Today dawned bright and sunny with a fresh descent into Trumpist darkness. The impeached “president,” currently on trial and awaiting his lackeys’ rote exoneration vote, lashed out against the House prosecutor who has laid bare his lawless corruption. And nothing can be done to police Trump when he uses Twitter for incendiary reasons – because Twitter’s rules of engagement are loose, and most demagoguery is constitutionally protected.

One passage in Trump’s morning tweet stood out. I’ve italicized it: “Shifty Adam Schiff is a CORRUPT POLITICIAN, and probably a very sick man. He has not paid a price, yet, for what he has done to our Country!”

What “price,” perchance, does Trump want him to pay?

It can’t be a political price, because Schiff’s California district, which he has served since 2001, is solidly blue. And it’s improbable that Schiff will be relegated to a Democratic minority by a red wave in 2020; the suburban women voters who powered the House blue wave in 2018 will likely renounce Trump and the GOP in even greater numbers this year.

So if Trump’s threat isn’t political, then what is it? Duh. It’s the same kind of threat that he tweeted last September: “If the Democrats are successful in removing the President from office (which they never will be), it will cause Civil War-like fracture in this Nation from which our Country will never heal.” Ah. That’s the authoritarian we’ve come to know – threatening violence against those who seek to uphold the rule of law.

During an appearance today on Meet the Press, Schiff was asked about the tweet: “Do you take that as a threat?”

Schiff replied: “I think it’s intended to be.” You or I would have the same reaction, if we were targeted in that language by the troll-in-chief.

(By the way, according to the federal statutes – 18 U.S. Code 115 – anyone who “threatens to assault…a United States official…with intent to impede, intimidate, or interfere with such official…while engaged in the performance of official duties, or with intent to retaliate against such official” is committing a federal crime.)

Some smart people – including progressive commentator Eric Boehlert and ex-Democratic candidate Kamala Harris – have urged Twitter’s leaders to throw Trump off the platform. Kara Swisher, the prominent tech journalist, has been particularly fervent: “It is incumbent on the giant social platforms to porevent the president from dangerously weaponizing their tools. If not, when the history of this era is written, they will be judged as completely failing in their duties as citizens.”

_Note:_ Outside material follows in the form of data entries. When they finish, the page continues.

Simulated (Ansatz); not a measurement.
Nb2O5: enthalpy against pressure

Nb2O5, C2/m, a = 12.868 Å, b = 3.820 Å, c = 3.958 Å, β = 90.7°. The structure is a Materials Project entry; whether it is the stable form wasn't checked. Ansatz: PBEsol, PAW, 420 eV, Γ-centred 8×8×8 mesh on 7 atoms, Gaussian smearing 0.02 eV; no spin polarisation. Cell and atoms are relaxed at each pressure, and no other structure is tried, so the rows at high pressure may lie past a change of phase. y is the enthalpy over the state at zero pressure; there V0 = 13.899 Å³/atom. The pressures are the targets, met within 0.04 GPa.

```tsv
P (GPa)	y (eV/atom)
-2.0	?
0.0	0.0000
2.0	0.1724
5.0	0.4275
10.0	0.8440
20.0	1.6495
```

But the problem – aside from clashing with First Amendment law, which protects robust and even incendiary speech (short “yelling fire in a crowded theater”) – is that if Trump were banned from Twitter, he’d be handed the perfect propaganda issue: proof that Big Technology was plotting to gag the champion of the aggrieved.

And Twitter’s leaders, understandably, don’t want to risk the slippery slope of deciding which tweets literally threaten violence or seem only to insinuate it. Hence, Twitter’s rules of engagement: “We do not allow users to make specific threats of violence against an individual (however) making vague or indirect threats are not actionable under this policy.”

Alas, there’s a big difference between some doofus in mommy’s basement tweeting “vague or indirect threats” – and the president of the United States doing the same. Nobody out there cares what the doofus tweets. Millions do care what Trump tweets. This country is littered with losers who are jonesing to make their mark by translating his incendiary words into action – as we’ve already seen. In 2018, after Trump repeatedly tweeted demagogic attacks against Obama, the Clintons, John Brennan, Maxine Waters, CNN, and George Soros, a devout Trump fan in Florida – duly inspired – mailed bombs to (among others) Obama, the Clintons, John Brennan, Maxine Waters, CNN, and George Soros.

As Kara Swisher sadly noted, “I doubt that Twitter executive and founder Jack Dorsey could have imagined that United States president would be so shameless and willing to cause harm by using the digital tools he built.” The only workable solution is to change presidents and end this digital reign of terror.